The FCA has published its 2019 Sector Views which provides an annual analysis of the changing financial services landscape and impacts on consumers and markets. In the cross-sector themes section of the report, the FCA examines common drivers of change emerging across the industry with a focus on:

  • technology led changes;
  • societal changes and their impact on financial needs of different generations;
  • the potential impact of Brexit; and
  • the macroeconomic environment.

In the section of the report on the investment management sector, the FCA highlights that in recent years, the biggest drivers of change have been:

  • the low interest rate environment;
  • significant regulatory change and scrutiny;
  • policy changes; and
  • technological developments.

For passporting and delegation, the FCA notes that Brexit has been an increasingly important factor. The FCA’s main concerns in this sector continue to be unsuitable products and services, high charges, and low quality products and services. It states that these, as well as consumer harm caused by financial or data loss from financial and cyber crime, could have knock-on effects for confidence and participation.
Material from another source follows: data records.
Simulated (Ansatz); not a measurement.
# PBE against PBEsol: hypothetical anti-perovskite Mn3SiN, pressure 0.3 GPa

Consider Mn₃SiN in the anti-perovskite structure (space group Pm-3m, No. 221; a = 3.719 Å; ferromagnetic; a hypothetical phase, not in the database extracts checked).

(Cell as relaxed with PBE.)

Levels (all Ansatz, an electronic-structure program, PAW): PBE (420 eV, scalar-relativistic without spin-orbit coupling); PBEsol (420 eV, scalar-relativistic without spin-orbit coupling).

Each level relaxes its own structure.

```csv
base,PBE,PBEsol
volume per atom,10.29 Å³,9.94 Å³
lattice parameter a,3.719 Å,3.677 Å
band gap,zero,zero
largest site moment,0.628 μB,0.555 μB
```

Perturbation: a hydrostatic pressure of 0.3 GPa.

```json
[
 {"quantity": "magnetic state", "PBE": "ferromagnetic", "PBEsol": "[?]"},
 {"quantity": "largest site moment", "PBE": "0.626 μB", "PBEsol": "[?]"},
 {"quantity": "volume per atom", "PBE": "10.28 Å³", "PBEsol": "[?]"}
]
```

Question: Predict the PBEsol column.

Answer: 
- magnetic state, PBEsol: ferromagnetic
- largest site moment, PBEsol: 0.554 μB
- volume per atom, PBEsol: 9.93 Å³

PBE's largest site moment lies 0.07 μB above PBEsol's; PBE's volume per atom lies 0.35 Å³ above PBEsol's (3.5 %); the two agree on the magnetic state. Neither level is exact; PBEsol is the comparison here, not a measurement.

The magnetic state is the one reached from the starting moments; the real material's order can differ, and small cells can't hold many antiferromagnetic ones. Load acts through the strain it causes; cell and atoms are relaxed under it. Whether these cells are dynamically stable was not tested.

Two main areas of challenges in the investment management sector which the FCA singles out are:

(1) the pricing and quality of services provided in the areas of asset management, institutional intermediaries and advice, and custody and investment administration; and

(2) threats to the stability and resilience of the UK’s financial markets through the oversight problems caused by automation in the financial services industry and greater outsourcing. The technology-linked risks are covered in our related blog: Technology high on the FCA's radar for investment managers.

The FCA welcomes comments on the paper to improve future editions and its business planning.